It's My Life

03-05 - Bah. Kablooey.


Ouch...That Hurts (*note sarcasm*)

Came across a diary entry tonite that was about me. Written by an ex friend who I've lost complete trust and respect for recently because of THIS, FOR ONE THING. It's funny how there always seems to be two sides to every story, but in this case, HERS is SO twisted and misconstrued from the original problem it's not even funny. It's crazy how people can start to believe their own story if they repeat it to themselves enough.

Original problem: She tells people things I have told her in confidence.
Problem from her view? I confront her and somehow it ends up that we (are apparently) fighting about my lack of emotions. I don't get it. I am emotionless, YET I AM NOT UPSET OVER THIS?? Do we not see the problem here?? Dang.

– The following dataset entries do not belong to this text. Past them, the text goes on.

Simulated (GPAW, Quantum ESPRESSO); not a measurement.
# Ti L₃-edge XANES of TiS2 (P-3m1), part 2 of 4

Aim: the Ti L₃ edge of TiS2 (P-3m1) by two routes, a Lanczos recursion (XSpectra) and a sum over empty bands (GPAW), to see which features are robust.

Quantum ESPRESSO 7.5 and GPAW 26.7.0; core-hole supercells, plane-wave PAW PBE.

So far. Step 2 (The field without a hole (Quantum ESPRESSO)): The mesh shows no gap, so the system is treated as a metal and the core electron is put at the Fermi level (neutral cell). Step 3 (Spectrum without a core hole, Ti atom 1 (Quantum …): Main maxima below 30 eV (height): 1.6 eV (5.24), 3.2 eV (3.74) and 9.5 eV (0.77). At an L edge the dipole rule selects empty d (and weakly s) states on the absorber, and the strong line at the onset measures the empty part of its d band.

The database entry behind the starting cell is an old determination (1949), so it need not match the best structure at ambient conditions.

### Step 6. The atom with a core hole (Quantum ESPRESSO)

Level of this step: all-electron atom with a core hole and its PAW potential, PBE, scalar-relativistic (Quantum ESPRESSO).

It makes HER happy that I apologized? All I apologized for was how rude I was to her. It's not really my style, but I was upset. I did NOT apologize for being so "emotionless". It is HER should should be apologizing for disrespecting me by breaking my trust but she's made it clear she was not in the wrong. So case closed. Apparently.

And I've had enough. It is I who gives up. I am done arguing. Fighting. Having to try to get my point across. I throw in the gloves.

PS I don't know why, but I just typed in her d-land address tonite for some reason. I had no idea that she even had updated it since I helped her create it over the holidays.